15-493 - Information Retrieval and Web Mining
Jamie Callan
Yiming Yang
Due: Tuesday, October 20, 2009

Homework #2

The purpose of this assignment is to gain experience with four different document ranking algorithms and two types of query operators.

This assignment consists of three major parts:

  1. Write a program that will evaluate queries and produce a ranking of documents;
  2. Do some experiments with different methods of ranking documents; and
  3. Write a report describing your program, the experiments, and your conclusions.
The report is an important part of your grade. Leave enough time to do a good job on it.

The Program

Your program should run a single retrieval experiment. A single retrieval experiment is a loop over a set of queries.

For each query:

  1. Read one query from the query file.
  2. Parse the query to create a corresponding query tree in which the internal nodes are query operators and the leaves are index terms. An example is shown below.
     

    Your query parser should handle the following cases:
    1. If a query has no explicit query operator, default to the typical choice for the retrieval algorithm;
    2. Discard terms that are stopwords; and
    3. Handle hyphenated terms (e.g., near-death) and other ambiguous forms of punctuation (use your own judgment about how to handle them).
  3. Evaluate the query, using a depth-first, term-at-a-time strategy. The evaluation of a leaf node should fetch the inverted list for the index term, if one is available. Note that some query terms may not occur in the index.
  4. Sort the matching documents by their scores, in descending order.
  5. Write the information for the best 100 documents retrieved to a file. Use trec_eval format (shown below).

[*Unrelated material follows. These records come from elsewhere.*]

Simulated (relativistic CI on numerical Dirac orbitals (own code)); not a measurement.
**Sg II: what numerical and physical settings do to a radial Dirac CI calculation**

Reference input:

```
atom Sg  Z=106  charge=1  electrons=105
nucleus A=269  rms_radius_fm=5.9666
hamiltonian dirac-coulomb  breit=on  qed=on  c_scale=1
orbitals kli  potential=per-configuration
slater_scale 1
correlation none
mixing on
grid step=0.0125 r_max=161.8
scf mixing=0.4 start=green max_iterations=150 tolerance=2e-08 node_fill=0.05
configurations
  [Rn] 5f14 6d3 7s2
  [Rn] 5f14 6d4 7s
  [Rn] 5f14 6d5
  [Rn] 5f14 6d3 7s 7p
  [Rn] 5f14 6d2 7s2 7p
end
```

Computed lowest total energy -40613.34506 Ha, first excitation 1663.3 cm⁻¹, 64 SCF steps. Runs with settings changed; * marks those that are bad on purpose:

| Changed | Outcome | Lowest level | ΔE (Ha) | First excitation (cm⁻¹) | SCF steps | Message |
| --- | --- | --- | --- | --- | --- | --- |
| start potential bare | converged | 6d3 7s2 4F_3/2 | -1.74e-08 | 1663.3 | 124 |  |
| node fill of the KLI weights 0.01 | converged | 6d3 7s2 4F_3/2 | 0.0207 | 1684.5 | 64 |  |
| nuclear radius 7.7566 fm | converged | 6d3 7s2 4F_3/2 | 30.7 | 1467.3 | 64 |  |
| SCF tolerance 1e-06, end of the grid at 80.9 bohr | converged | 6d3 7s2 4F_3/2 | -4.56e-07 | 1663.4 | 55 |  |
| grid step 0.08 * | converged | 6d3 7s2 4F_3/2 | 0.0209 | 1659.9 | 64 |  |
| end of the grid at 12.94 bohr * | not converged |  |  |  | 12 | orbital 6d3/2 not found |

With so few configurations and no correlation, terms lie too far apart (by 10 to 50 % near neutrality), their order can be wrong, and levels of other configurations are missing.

You must develop and compare four different ranking algorithms (step 3, above).

  1. Vector Space: The vector space retrieval model, using LNC.LTC weighting.
  2. The query likelihood retrieval model, with two-stage smoothing.
  3. Indri: The query likelihood retrieval model, with Dirichlet priors.
  4. Custom: Your own ideas.
All four ranking algorithms must be capable of processing unstructured queries using the standard method of combining scores for that algorithm (summation for vector space, probabilistic AND for query likelihood and Indri).

Your program must support two additional query operators for two of the ranking algorithms.

  1. Vector Space:
    1. #OR, using the p-norm algorithm.
    2. #NEAR/n, using the algorithm implemented in HW1.
  2. Indri:
    1. #OR, using Indri's probabilistic OR algorithm.
    2. #NEAR/n, using the algorithm implemented in HW1.
The query language should use a prefix-style query language. For example, the OR operator is defined as "#OR( )"; NEAR operators should be defined similarly "#NEAR/n".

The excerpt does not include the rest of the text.